Simple and Effective Specialized Representations for Fair Classifiers

Simple and Effective Specialized
Representations for Fair Classifiers

1. Human Inspired Technology Research Center, University of Padua (Padova), Italy
2. Department of Information Engineering, University of Padua (Padova), Italy

* Equal contribution

Proceedings of the 39th Annual Conference on Neural Information Processing Systems (Neurips), San Diego, California, 2025.

            
    @inproceedings{SinigagliaSartorCecconSusto2025,
        author    = {Alberto Sinigaglia and Davide Sartor and Marina Ceccon and Gian Antonio Susto},
        title     = {Simple and Effective Specialized Representations for Fair Classifiers},
        booktitle = {Advances in Neural Information Processing Systems (NeurIPS)},
        year      = {2025},
    }

TL;DR

We learn specialized fair representations without adversarial training using a Characteristic Function Distance penalty (FmCF).
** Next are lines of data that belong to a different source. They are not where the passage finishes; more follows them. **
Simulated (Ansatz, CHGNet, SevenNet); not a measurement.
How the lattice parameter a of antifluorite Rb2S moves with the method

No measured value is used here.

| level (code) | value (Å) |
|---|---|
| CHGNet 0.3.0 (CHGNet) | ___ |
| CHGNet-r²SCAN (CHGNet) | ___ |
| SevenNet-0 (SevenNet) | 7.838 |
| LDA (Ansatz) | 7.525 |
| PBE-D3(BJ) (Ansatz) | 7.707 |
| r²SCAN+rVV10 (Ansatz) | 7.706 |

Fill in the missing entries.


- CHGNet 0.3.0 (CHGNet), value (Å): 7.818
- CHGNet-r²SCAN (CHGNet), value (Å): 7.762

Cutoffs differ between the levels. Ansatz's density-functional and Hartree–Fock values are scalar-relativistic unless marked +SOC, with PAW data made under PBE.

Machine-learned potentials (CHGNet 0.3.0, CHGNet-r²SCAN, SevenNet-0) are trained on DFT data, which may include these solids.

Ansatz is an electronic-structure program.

We introduce a simpler, classifier-focused variant (FmSS) that matches first/second moments and yields provable guarantees for logistic downstream models.

Across standard fairness benchmarks, our methods match or surpass prior work on accuracy while reducing sensitive-attribute leakage.

Abstract

Fair classification is a critical challenge that has gained increasing importance due to international regulations and its growing use in high-stakes decision-making settings. Existing methods often rely on adversarial learning or distribution matching across sensitive groups; however, adversarial learning can be unstable, and distribution matching can be computationally intensive. To address these limitations, we propose a novel approach based on the characteristic function distance. Our method ensures that the learned representation contains minimal sensitive information while maintaining high effectiveness for downstream tasks. By utilizing characteristic functions, we achieve a more stable and efficient solution compared to traditional methods. Additionally, we introduce a simple relaxation of the objective function that guarantees fairness in common classification models with no performance degradation. Experimental results on benchmark datasets demonstrate that our approach consistently matches or achieves better fairness and predictive accuracy than existing methods. Moreover, our method maintains robustness and computational efficiency, making it a practical solution for real-world applications.

Overview of the framework: the encoder maps inputs $X$ to representations $Z$ that retain task-relevant structure while minimizing sensitive information via (i) CF matching (FmCF) or (ii) sufficient-statistics alignment (FmSS).

Method at a Glance

FmCF — Fairness matching Characteristic Function

For each group $s \in \mathcal{S}$, we penalize the Characteristic Function Distance (CFD) between $\mathbb{P}(Z\mid S{=}s)$ and a target (e.g., standard Normal):

$$\operatorname{CFD}_{\mathbb{P}_T}^2\big(\mathbb{P}(Z\mid s), \mathbb{P}(\mathcal{N})\big)\;=\; \mathbb{E}_{T}\big[\,\lvert \varphi_{Z\mid s}(T) - e^{-\|T\|^2/2}\rvert^2\,\big].$$

Monte Carlo draws $T\!\sim\!\mathbb{P}_T$ make the objective differentiable and easy to use with any encoder.

FmSS — Fairness matching Sufficient Statistics

For classification, matching the first two moments of $\mathbb{P}(Z\mid S)$ is sufficient to limit a logistic adversary. We minimize the KL to $\mathcal{N}(0,1)$ per group:

$$\mathrm{KL}\big(\mathcal{N}(\mu_s,\sigma_s^2)\,\|\,\mathcal{N}(0,1)\big) = \tfrac{1}{2}\,\big(\sigma_s^2 + \mu_s^2 - 1 - \log \sigma_s^2\big).$$

This yields provable guarantees for logistic downstream models while remaining lightweight and stable in practice.

Fairness Guarantees & Practical Notes

Provable control (FmSS)

Matching group-wise means and variances makes $Z$ uninformative for a logistic adversary (coefficients trend to zero as moments align), delivering post-hoc fairness certificates for that model family.

Practical deployment

Unlike several competing approaches, the trained classifier does not require the sensitive attribute at inference. The penalties add little overhead and plug into standard PyTorch training loops.